Tesla Deliveries Set New Record In Q1

Three stock analysts who focus on Tesla told Bloomberg last week they expected total Tesla deliveries for the first quarter of 2017 to total 24,200 cars. They were wrong. Late Sunday, Tesla announced it had actually delivered 25,000 cars — 13,540 Model S sedans and 11,550 Model X SUVs. Combined, that puts Tesla deliveries 69% ahead of deliveries during the same quarter last year.

Tesla Model 3 Tesla deliveries

Tesla produced a total of 25,418 cars in the first quarter — a new record for the company. 4,650 vehicles were reported as being “in transit” at the end of the quarter. Tesla does not count a vehicle as “sold” until it has actually been delivered to the customer with all the paperwork completed. There were around 6,000 “in transit” cars at the end of the fourth quarter of 2016 that were included in the numbers for the first quarter.

There are a couple of things a sharp eyed person could take away from these numbers. One, the number of Model X cars sold is rapidly catching up with the number of Model S sedans. It took Tesla a hellishly long time get Model X production up to speed, but now that it has, the Model X is contributing strongly to the company’s bottom line. Two, Tesla is on pace to meet its objective of delivering 50,000 cars in the first half of 2017 — equaling its total production for all of 2016.

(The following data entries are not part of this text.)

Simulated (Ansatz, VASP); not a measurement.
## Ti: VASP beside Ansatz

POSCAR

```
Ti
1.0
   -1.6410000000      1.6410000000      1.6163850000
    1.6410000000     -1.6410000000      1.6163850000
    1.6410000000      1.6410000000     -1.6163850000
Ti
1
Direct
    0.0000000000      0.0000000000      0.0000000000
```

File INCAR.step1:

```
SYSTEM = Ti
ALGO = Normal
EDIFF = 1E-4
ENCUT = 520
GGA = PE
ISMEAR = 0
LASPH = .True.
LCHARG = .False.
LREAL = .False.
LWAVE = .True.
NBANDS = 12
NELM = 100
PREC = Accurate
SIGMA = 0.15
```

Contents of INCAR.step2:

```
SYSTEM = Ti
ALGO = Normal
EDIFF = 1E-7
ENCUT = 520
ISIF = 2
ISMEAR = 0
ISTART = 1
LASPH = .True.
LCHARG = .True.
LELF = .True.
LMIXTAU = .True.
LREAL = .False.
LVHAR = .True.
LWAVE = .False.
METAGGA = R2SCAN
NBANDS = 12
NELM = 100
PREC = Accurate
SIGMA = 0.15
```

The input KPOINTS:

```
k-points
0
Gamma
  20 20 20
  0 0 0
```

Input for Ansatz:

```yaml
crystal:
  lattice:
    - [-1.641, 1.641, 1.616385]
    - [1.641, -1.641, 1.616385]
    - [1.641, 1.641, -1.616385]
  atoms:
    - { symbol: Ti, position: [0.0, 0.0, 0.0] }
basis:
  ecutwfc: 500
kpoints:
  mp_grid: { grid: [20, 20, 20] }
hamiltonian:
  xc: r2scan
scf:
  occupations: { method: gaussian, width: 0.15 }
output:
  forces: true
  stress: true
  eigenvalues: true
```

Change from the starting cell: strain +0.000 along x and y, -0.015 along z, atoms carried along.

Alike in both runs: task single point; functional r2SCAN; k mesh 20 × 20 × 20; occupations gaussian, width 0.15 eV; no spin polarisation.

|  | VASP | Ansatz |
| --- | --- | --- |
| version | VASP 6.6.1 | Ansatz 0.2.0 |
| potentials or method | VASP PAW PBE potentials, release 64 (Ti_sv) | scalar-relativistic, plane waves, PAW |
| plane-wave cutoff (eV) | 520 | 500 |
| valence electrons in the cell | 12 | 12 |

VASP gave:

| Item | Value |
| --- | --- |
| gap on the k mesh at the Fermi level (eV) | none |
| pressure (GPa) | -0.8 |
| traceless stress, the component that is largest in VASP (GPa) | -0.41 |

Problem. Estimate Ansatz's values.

Three, production at the Fremont factory was shut down for about a week last month as the company worked to get the Model 3 line up and running. Tesla now has cars built on that line — known in the industry as “early release candidates” — being test driven in the real world. Regular production is slated to begin July 1, although Elon Musk admits that is an aggressive target.

Musk thinks it is more realistic that the Model 3 line will be running at full speed later this year, but he is one of those people who thinks goals should always be set high to encourage maximum performance. So far, his strategy is working beautifully.